The trouble is...People aren't hungry on your schedule.  Prison visits may be the same time as your tee time.  A child getting dressed for school on the other side of town may very well coincide with your quiet time.  Sickness does not afflict at times when your kids do not have soccer practice.

Our quest for the perfect life may very well result in an empty life.

On our trip this year, we went to Costa Rica with no real plan for service and no projects to manage, participate in, and critique.  At the most basic level, it was very difficult for me, the master of inflexibility.

Through prayer and counsel, I have come to learn that we are here to love.  We are here to help the helpless, to comfort the afflicted, and to encourage the downtrodden.  We are here to pray for the hopeless, to sense discomfort, to notice pain.  But in all these things, there is no plan, no project, and no schedule.

There is a simplicity in love.  It boils down to this...

We are available.

Are you available to love?

Have a great day.  Bill

Monday, November 25, 2013

The Christian life - Pray specifically, work doggedly, venture willingly, love passionately

As has been our tradition during our three family missions in Costa Rica, we usually end our day with a reading of a chapter from a missionary biography.  This year, Vickie brought "Hudson Taylor."

We've done a night-time family devotional since Bradley was very little, and we've continued up to the present day.  During these years, I can't say that all the devotionals have been listened to intently.  Drowsiness, a late hour, a grumpy leader (me) :), and bad attitudes from time to time have diminished their effectiveness.  However, I can say that all our family members have enjoyed these missionary stories, and have gained inspiration for what we're doing with the life of our family.

In the three chapters we've read so far, Hudson Taylor has crossed the line of faith and become a passionate follower of Jesus Christ.  He has learned the importance of having a friend in ministry (his sister).  He has received his mission (inland China) through a consistent prayer life.  He has come to understand the difficulty of what he has been given (the Opium Wars has left the Chinese filled with hate against the "white barbarians" as they called the British.  He has begun to prepare himself for his mission by working passionately to a) learn Chinese, b) improve his physical fitness for the journey to China and the terrain in China, c) learn the Chinese culture by voraciously reading everything he could get his hands on, d) praying regularly for God to lead Him.

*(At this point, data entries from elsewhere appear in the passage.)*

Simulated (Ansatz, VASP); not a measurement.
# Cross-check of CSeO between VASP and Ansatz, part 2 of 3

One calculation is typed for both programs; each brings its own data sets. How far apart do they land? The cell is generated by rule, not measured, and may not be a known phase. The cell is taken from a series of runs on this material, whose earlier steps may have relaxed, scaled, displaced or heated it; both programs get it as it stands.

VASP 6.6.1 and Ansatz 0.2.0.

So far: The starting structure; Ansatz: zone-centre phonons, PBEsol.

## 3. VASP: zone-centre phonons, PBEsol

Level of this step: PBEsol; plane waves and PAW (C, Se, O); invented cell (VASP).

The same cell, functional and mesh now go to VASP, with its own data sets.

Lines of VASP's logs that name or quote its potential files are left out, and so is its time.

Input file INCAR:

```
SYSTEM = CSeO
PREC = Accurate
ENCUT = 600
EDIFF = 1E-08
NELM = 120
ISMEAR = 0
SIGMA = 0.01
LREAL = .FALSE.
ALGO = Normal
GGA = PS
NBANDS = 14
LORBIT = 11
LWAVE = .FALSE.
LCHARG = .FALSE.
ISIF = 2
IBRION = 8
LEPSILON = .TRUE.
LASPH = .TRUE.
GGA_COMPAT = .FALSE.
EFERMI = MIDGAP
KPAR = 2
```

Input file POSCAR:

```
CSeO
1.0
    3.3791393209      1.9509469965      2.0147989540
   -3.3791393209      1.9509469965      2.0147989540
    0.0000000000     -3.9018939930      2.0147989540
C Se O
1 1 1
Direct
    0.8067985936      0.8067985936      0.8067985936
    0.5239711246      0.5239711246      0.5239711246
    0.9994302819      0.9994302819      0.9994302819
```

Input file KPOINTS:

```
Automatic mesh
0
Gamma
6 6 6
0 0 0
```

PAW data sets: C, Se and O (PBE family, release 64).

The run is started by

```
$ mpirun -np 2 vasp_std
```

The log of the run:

What can my family and I learn from Hudson Taylor?

1)  Amazing is defined as causing great surprise or wonder; astonishing. Our family is not amazing.  We are generally speaking, an average family. We must work doggedly to accomplish anything of value for the Lord.

2)  We are to be grateful for the opportunity to be involved in ministry with family.  To have partners in ministry is one thing, to be with family is a rich blessing.

3) We must understand that the world despises the Christian message.  This manifests itself in dismissal, denial, and sometimes, hate.  We must respond to dismissal, denial, and hate, with love, love, and love.

4) We must pray regularly for God's leading in Costa Rica and also back home in the United States.  God has a plan for our lives, but we must make ourselves ready to carry out that plan.

5) We must be fit, alert, and well-studied to accomplish what we need to in God's kingdom.  Laziness and ignorance only bring shame to the Lord.

Now, I pose the question to you?  What can you learn, not from me, but from Hudson Taylor?

Have a great week!  

(Here is a picture of my children having some agua de coco with a friend in a fruit and vegetable market in San Antonio de Belen, Costa Rica.)

Saturday, November 23, 2013

Served, heard, and helped - the context changes everything

As Christians, at least where I have lived, our distorted view of our importance and our worth has dramatically altered the purpose of churches and missions.

The Bible is very clear about our value to the Lord.   We are treasured above all creation, we are loved so highly that the Lord Himself laid down His life for us.  We have a Father who is intimately involved in our coming and going.  Most importantly, that value is not earned.  It is a free gift through Jesus Christ.  To receive the gift, we must humble ourselves, admit our sinfulness, and receive His everlasting love.

Grace and mercy aside, in this world, we all must learn to make our own way, to become responsible contributors to whatever is in store for us.

Unfortunately, somewhere along the way, schools and organizations decided that the finest way to help a child become a responsible adult was to praise them highly, to affirm them in who they are, rather than in what they do.  I know this is a vague generalization, but I have seen the results in the organizations in which I've worked.

In families, this is appropriate and right.  Our children are special to us because, they are ours.  They are part of our family.  We're interested in them and we love them because of who they are NOT what they do.

I can't tell you how discouraging it is to meet young people in the workplace who have a mistaken notion of their value to the organization. They believe that if they show up for work they should be rewarded, when in actuality, the organization is looking for performance.  Companies are cruel teachers to those who have led coddled existences.

In religious circles, many churches are designed around the needs that are felt by the members and attenders.  I don't see how a church whose growth depends upon attracting people by providing programs for their needs, can then turn around and ask these same people to be humble servants.  I'm sure there's a small percentage that leaps this chasm, but many will sit back and soak in the attention and never make the transition from "served" to "servant."

Which leads me to my thought for today...mission trips.  

If you are going to go on a mission trip, please think on these things.  

You are going to serve, not to be served.  Purpose yourself never to whine about your room, the bathrooms, your food, your schedule, your team, or your leaders.

You are going to hear, not to be heard.  You have little to offer the ones who have dedicated their lives to the local people and the local church. However, they might want to be heard.  Hear their words, encourage them, and pray mightily for the Lord to use your prayers to aid their mission.

You are going to help, not be helped.  Don't act in such a way, that attention is drawn to you and not to those who work in the area full time. Behave responsibly so that when you leave, the missionaries say "That man or woman was such a blessing."

For some, this might be the first time that you are not close to the center of attention.  Relish the experience, it is pleasing to the Lord, and will be helpful to you as you grow in your life.

Thursday, November 21, 2013

Would you like some whine with that cheese? Not at this place.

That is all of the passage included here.